The road broke from the drudgery of a motorway into a main road, a dual carriageway for the most part and the scenery grew better as we trundled along
Finally we stopped for fuel. My range was improving. We stopped around 145 miles and I had several litres left. We grabbed some breakfast in a motorway service centre and it turned out to be excellent and cheap as well. We didn't have enough money after he refused our card but ever that wasn’t a problem and he took what we had with a smile.
After the petrol station around Nis we headed out to follow the road and there was an instant dramatic shift as we entered the mountains. We were in a truly foreign land. Craggy peaks of rock oversaw us as we winded our way through narrow paths claimed back from the awesome natural beauty of this region. The roads were amazing, clean, clear and trustworthy and they wound through some truly amazing views. We were lucky enough to even have good weather with temperatures around 17 which were comfortable even with the winds.
Even after we passed the initial outcropping of rock the barren, rugged landscape kept us entertained for miles to come until eventually we found the Bulgarian border. We had to climb to reach it and the clouds darkened the sky. The views closed in until eventually an ugly scar of human nature blighted our view with a border crossing
The entrance was pretty straight forward too. They checked our stuff and we were in Bulgaria. Suddenly the trappings of wartorn poverty were swept aside. The roads were clear and smooth and the edges were tidy and clear. We made good time towards Sofia, a large city along the way we wanted to see. From the last 10 miles we were able to see the outskirts so we knew this was going to be a big and impressive place to visit.
I could write a diatribe on my initial impressions as we crossed the border and entered the town but Marcin said it in words that surpassed anything I could imagine and eloquently summed up our thoughts and impressions. We stopped at a set of lights and he looked around at the town sprawled out before him and then he turned to me and said, "Oh dear."
On the right was a shanty town full of an ethnic minority that had been thrown to the wolves. Tiny ramshackle huts were fully along the length of a small river as far as we could see. People, darker than the average and different looking were laying on the pavement smoking and drinking things that had no business in the human body while the passers-by locked their windows. Someone approached Marcin and made a strange gesture with his fingers over his mouth that looked as though he wanted to offer oral sex
We left in a hurry. With the traffic, the grey and unpleasant buildings and even greyer and more unpleasant people the entire city was the visual equivalent of a punch to the throat. The roads in the city are polished so they look strangely like they’re wet. At one point Marcin braked and carried on for 4-5 metres after his ABS though he was lying about wanting to stop. Outside of town the roads were a mixture of ok for a few yards and like riding on an overturned truckload of spilled dildos. The bike vibed all over the place but you get used it after a while, I guess.

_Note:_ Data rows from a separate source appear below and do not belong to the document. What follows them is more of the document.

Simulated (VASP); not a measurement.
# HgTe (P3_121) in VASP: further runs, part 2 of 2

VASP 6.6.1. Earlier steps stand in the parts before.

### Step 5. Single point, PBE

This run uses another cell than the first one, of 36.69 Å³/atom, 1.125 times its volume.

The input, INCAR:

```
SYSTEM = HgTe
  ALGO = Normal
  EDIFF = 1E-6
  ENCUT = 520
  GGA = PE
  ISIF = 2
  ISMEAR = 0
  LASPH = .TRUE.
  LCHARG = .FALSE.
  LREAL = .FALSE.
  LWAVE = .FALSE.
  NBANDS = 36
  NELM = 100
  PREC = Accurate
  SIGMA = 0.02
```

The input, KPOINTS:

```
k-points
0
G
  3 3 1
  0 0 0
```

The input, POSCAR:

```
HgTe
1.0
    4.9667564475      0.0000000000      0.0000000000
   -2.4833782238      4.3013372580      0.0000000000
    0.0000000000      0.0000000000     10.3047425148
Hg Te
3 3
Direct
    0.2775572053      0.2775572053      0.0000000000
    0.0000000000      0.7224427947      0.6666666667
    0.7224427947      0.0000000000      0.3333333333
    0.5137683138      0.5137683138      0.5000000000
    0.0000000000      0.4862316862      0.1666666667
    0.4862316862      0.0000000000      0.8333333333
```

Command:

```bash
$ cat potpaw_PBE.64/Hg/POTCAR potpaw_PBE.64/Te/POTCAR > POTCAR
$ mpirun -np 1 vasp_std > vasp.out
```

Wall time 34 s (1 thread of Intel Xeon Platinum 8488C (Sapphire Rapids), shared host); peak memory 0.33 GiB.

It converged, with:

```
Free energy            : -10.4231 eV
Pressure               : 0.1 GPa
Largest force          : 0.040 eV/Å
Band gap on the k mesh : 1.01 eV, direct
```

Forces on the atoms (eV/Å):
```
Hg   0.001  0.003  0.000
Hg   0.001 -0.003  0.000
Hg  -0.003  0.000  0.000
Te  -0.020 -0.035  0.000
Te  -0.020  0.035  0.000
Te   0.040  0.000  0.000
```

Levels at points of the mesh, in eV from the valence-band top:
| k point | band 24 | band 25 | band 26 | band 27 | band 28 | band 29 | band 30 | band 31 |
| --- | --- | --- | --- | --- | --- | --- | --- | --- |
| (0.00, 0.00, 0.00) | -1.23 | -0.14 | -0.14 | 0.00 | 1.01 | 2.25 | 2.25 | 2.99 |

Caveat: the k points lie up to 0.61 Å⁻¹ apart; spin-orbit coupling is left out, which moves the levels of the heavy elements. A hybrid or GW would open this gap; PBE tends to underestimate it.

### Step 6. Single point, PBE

We motored on towards the next biggest town and Marcin insisted he wanted to do another 50 miles so as it was still light I agreed.
I had seen even better fuel economy than last time so I’m assuming now that my bike had suffered from a bout of crappy petrol. I put in some higher than usual octane gas and hoped she would be ok. There was a strange rattling noise coming from the front of my bike. I assumed it was my screen which is only held on by stupidity but it turned out to be coming from the back of the bike in front.
Like earlier as soon as we left the station the scenery changed only this time the main road became a back-street and the warnings about the Eastern part of Europe not being accurate on GPS took a pointedly apparent turn for the worst.
Long story short, we spent 3 hours riding around lost. Night crept in and darkness made navigation as much fun as sitting on a 650 single at maximum revs for hour after hour. Motels seemed more interested in ripping us off than offering any kind of service. Eventually we found a town through more luck than judgement and ended up with a half decent hotel to crash at.
The end of a long and interesting day.